March 19, 2015
by Mark Donnolo, Managing Partner, SalesGlobeValue proposition is a critically important part of the sales process—it’s how you differentiate your offer to your customer and take focus away from conversations strictly around price negotiations. But how do you craft an innovative value proposition? A staffing firm recently worked through five generations of idea sources to find their unique value proposition.
How have people within our own company created and delivered our value proposition over the past 15 years?
Historically, the company had done it largely through high level corporate messages about relationship, sourcing of quality candidates, and understanding the business. But outside the executive suite most of the company didn’t really understand what a value proposition is, let alone how, when, and why to use it. To most sales reps, their value proposition was a one-dimensional idea they might insert into a customer sales call.
How have other companies in our industry, including our competitors, delivered their value propositions?
Throughout the industry, many of the value propositions were around speed and price. Though competitive, the value propositions of competitors left a lot to be desired, which meant that there might be an opportunity for the staffing company to do something unique. While the industry moved toward speed and price, the staffing company felt that its high standards ultimately ensured a better solution for the customer. When the company compared its value proposition to others in the industry, its leaders realized that communicating the value proposition was especially important because it was so different.
How do companies with similar business models deliver their value propositions?
The company looked at other services organizations including consulting, outsourcing, law firms, agents, and resellers. All of these organizations had parallels to staffing, such as representing and reselling the services of others. In the consulting and legal professions they found components that the staffing firm could leverage as part of its value proposition. Some examples include treating customers as clients, creating customer loyalty, and providing advisory services in addition to the core product.
How do companies with dissimilar business models deliver their value propositions?
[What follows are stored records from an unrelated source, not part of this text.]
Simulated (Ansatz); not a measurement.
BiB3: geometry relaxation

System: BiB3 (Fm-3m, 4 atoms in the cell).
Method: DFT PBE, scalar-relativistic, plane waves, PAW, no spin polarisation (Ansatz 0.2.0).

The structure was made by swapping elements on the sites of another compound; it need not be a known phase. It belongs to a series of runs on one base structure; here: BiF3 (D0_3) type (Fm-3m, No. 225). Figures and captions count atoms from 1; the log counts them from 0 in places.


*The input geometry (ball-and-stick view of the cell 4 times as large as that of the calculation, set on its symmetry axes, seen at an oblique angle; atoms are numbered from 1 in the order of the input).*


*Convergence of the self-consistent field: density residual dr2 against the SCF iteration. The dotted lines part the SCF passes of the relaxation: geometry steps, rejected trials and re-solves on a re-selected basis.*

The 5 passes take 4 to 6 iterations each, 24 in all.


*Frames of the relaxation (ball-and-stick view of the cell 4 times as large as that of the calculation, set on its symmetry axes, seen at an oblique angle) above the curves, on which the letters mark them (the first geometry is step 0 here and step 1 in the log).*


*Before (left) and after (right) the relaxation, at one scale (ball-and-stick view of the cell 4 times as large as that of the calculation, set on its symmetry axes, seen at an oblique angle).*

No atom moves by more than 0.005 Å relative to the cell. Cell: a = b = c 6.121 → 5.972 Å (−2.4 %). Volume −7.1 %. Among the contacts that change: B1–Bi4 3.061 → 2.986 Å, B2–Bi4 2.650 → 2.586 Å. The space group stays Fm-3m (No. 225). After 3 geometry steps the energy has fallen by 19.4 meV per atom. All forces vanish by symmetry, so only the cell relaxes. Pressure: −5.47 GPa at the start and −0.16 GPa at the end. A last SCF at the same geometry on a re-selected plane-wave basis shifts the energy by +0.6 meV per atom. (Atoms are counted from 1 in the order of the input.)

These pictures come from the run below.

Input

Here, they considered companies that rapidly provide products and services while keeping down costs—similar to pre-sourcing candidates. They also considered retail, such as grocery stores or clothing stores, where customers pick out the products they want, pay for them, and leave. This prompted the staffing company to think about an online database of their contractors, their availability, and their prices so clients could shop for a client.
The staffing firm also looked at parallels in the shipping industry, where companies in price wars create their value propositions around other services such as logistics, which wrap around their core services.
How do organizations outside of business deliver value?
Not surprisingly, fifth generation parallels extend way beyond the staffing company and its ability to deliver a great health care contractor. How do families deliver a value proposition? Respect? Monetary means? Guilt? How is loyalty created among all those crazy aunts and uncles?
Admittedly some of these ideas began to get far out there, but that’s the point. Half-joking suggestions of guilt and family sparked ideas about treating the contract employees like family—organizing company-wide annual family picnics, for example, and collecting testimonials from contract employees who felt the same affinity for their employer that a full-time employee might feel. These ideas all became part of the value proposition about how well the company treats its contractors, enabling it to hire only the best.